Parameter Prediction¶

Header: libxs_predict.h

Predict output parameters from input parameters using fingerprint-guided polynomial interpolation and kNN classification. Supports incremental training, model persistence, confidence-gated evaluation, output transforms, and thread-safe operation.

Mode Flags¶

typedef enum libxs_predict_mode_t {
  LIBXS_PREDICT_AUTO        = 0,
  LIBXS_PREDICT_INTERPOLATE = 1,
  LIBXS_PREDICT_CLASSIFY    = 2,
  LIBXS_PREDICT_TEMPORAL    = 4
} libxs_predict_mode_t;

ORable flags controlling prediction behavior: - AUTO (0): fingerprint decides per-output (default). - INTERPOLATE: force polynomial for all outputs. - CLASSIFY: force kNN vote for all outputs. - TEMPORAL: timeseries mode -- enables recency weighting (recent neighbors preferred), continuous output (no snap-to-nearest), and local coherence smoothing across horizon steps. Only effective when set_series was called (nseries > 0). For timeseries models without this flag, temporal heuristics auto-enable only when the query falls outside the training bounding box.

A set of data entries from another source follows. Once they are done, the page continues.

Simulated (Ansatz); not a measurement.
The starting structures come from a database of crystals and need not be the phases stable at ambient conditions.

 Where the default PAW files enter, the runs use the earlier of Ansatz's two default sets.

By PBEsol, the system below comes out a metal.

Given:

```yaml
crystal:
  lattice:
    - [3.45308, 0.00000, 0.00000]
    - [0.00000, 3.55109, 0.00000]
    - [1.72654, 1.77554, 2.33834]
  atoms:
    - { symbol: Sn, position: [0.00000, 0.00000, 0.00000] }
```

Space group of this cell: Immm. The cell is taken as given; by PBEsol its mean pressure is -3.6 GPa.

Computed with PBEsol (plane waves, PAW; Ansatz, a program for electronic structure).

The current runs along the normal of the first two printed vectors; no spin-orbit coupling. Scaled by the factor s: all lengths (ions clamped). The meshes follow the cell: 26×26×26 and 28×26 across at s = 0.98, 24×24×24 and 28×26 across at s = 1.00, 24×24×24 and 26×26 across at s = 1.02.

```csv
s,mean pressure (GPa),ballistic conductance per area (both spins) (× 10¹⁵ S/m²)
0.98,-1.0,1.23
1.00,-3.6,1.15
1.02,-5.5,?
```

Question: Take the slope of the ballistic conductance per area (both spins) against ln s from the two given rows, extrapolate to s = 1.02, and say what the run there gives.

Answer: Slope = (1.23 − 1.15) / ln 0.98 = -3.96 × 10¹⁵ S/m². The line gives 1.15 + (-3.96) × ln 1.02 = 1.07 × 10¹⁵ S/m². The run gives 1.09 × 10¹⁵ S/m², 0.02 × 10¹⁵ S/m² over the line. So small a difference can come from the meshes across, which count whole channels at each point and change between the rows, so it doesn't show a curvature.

Example: LIBXS_PREDICT_CLASSIFY | LIBXS_PREDICT_TEMPORAL forces kNN-weighted projection forward with temporal heuristics.

Input Decomposition and Feature Selection¶

typedef enum libxs_predict_decompose_t {
  LIBXS_PREDICT_RAW     = 0,
  LIBXS_PREDICT_SPREAD  = 1,
  LIBXS_PREDICT_PCA     = 2,
  LIBXS_PREDICT_SETDIFF = 3,
  LIBXS_PREDICT_FISHER  = 4,
  LIBXS_PREDICT_RF      = 5,
  LIBXS_PREDICT_HKNN    = 6
} libxs_predict_decompose_t;

Controls input processing and prediction strategy:

RAW (0): no decomposition, standard kNN (default).
SPREAD: sum/diff modes for anti-correlated pairs (2 series). Forward: sum = (A+B)/2, diff = (A-B)/2. Inverse: A = sum+diff, B = sum-diff. Only effective when nseries == 2.
PCA: principal component rotation of the input space. At build time, computes eigenvectors of the input covariance matrix (Jacobi iteration), stores the rotation matrix, and transforms all entries into PC space. Weights are auto-set to zero out PCs below the 95% cumulative variance threshold (dimensionality reduction). Applied via libxs_gemm.
SETDIFF: automatic feature selection using libxs_setdiff. At build time, scores each input dimension by class separability (per-class-pair setdiff with 5% tolerance, range-normalized). Zeroes weights for features below the median score. Supervised (uses output labels).
FISHER: automatic feature selection using Fisher's discriminant ratio (between-class / within-class variance). At build time, computes per-feature Fisher score, applies sqrt weighting above median, zeroes below. Supervised. Generally best for kNN classification.
RF: Random Forest classification. At build time, trains an ensemble of 100 decision trees per output (bootstrap sampling, sqrt(ninputs) random features per split, Gini impurity). At eval time, returns majority vote across trees. Per-output confidence = vote fraction. Excels on high-dimensional classification (37+ features). Persisted in save/load (compact on-disk format: 15 bytes/node).
HKNN: hierarchical kNN. At build time, partitions data using a Fisher-guided kd-tree (output-aware dimension selection, adaptive balance penalty) followed by Lloyd refinement. Uses Gini impurity when a single categorical output is detected. A soft cap based on the Fisher/Gini score suppresses marginal splits near target cluster count. Inference uses standard kNN within each partition. Best for structured parameter prediction where output-aware spatial partitioning outperforms geometric k-means.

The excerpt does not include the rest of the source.